WHAT TO EAT & DRINK IN NEW ZEALAND
From the freshest seafood, to world-famous meats, to Russian dancer-inspired desserts (strange, but true!), the spectrum widely varies when it comes to New Zealand cuisine. Work up an appetite every day you’re on tour so you can dig into these classic dishes.
- Lamb. One of New Zealand’s biggest exports is lamb meat, so naturally it’s a popular food throughout the country. New Zealand lambs are grass-fed, an aspect that contributes to its unique taste. Lamb is often roasted with rosemary and served with vegetables in higher-end restaurants or pubs.
- Green-lipped mussels. They don’t call these mussels “green-lipped” for nothing. The seafood boasts an eye-catching bright-green color to go along with their impressive size and delicious taste. The native New Zealand shellfish is usually sauteed or steamed. Green-lipped mussels pair perfectly with a glass of Sauvignon Blanc.
- Fergburger. This is not an ordinary hamburger. The legendary Fergburger is known for its size (huge) and quality New Zealand beef. In Queenstown, locals and visitors alike lineup for burgers—proof that backs customers' claims that it’s the world’s best burger. Our staffer Brittany snagged a bite while on tour in New Zealand and said “There’s always a line, but the flavorful food made with fresh ingredients is truly worth the wait.” Brittany loved her Fergburger so much, she named it a top thing to do in New Zealand.
- Hāngi. More than a food, hangi is a cultural experience in the form of a feast. This traditional Maori meal uses a man-made underground oven to slow cook meat and vegetables (like chicken, beef, potatoes, carrots, and corn). The process is a long one, and the meal is typically served only on special occasions. Visit a Maori village and join in on a hangi feast while you learn about their ancient customs and watch traditional dances and chants.
- Pavlova. Save room for dessert! There’s an ongoing debate on whether Pavlova, named after the Russian ballet dancer Anna Pavlova, was created in Australia or New Zealand. She toured both countries at the height of her fame and New Zealand claims they made the dessert in honor of her visit. Regardless of its origins, it’s a true treat made from meringue and topped with fruit and cream.
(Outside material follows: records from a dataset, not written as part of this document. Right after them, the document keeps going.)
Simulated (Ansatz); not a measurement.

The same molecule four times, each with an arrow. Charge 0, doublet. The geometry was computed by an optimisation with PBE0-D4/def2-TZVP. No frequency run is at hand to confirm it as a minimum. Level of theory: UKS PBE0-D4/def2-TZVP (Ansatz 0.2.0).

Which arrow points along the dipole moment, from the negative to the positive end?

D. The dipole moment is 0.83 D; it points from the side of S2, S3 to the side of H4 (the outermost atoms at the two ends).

- L & P. Lemon & Paeroa (L&P for short) is a popular lemon soda that takes its name from the town it was invented in (Paeroa, on the North Island). Best compared to Sprite, the sweet, citrusy soda is a favorite in New Zealand. Grab it at any convenient store, grocery store, or fast food restaurant.
- Wine. New Zealand produces some of the best wines in the world. The Marlborough region is famous for its top-notch Sauvignon Blanc, a must-try when you travel to New Zealand. The Otago region, the southernmost wine producing region in the world, is known for its Pinot Noir with fruity and herby notes. Don’t overlook their Chardonnay and Pinot Gris either! Whatever you choose, it’s hard to go wrong with New Zealand wine.
THE BEST SOUVENIRS TO BUY IN NEW ZEALAND
New Zealand is famous for so many different things, it’s hard to know which souvenir will best encapsulate your trip. Whether it was the modern culture, native traditions, or the stunning nature that spoke to you, these are the most meaningful treasures you can bring home from your visit to New Zealand.
- Pounamu necklace. Also known as jade or greenstone, pounamu is a significant part of Maori culture and a great way to remember the traditional experiences you had on tour. Legend has it that it’s bad luck to buy a pounamu necklace for yourself, so if you’re superstitious, buy it as a gift! Cuba Street in Wellington is known for its number of quality jewelers if you’re looking to bring home this authentic Maori keepsake.
- All Blacks jersey. If you’re a sports fan, an All Blacks jersey is a classic New Zealand souvenir. As the country’s national sport, rugby is second to none. The All Blacks give Kiwis plenty to cheer about with their stand-out performances, including three world cup titles.
- Kete bag. The Maori people hand weave these handy tote bags from flax leaves. The weaving process, called raranga, was originally used to make fishing nets, ropes, and baskets. Kete bags are lightweight and durable and make a great cultural souvenir.
- Paua shell. Paua is the Maori word for sea snail (also known as Abalone), a shellfish harvested for its delicate inner flesh as well as its colorful outer shell. Paua grow in the clean, shallow waters off New Zealand’s coast and harvesters must free dive to collect them (it’s illegal to use scuba diving equipment). The shells are cleaned and polished to reveal a pearly blue-green hue and used to make jewelry, small dishes, boxes, and ashtrays.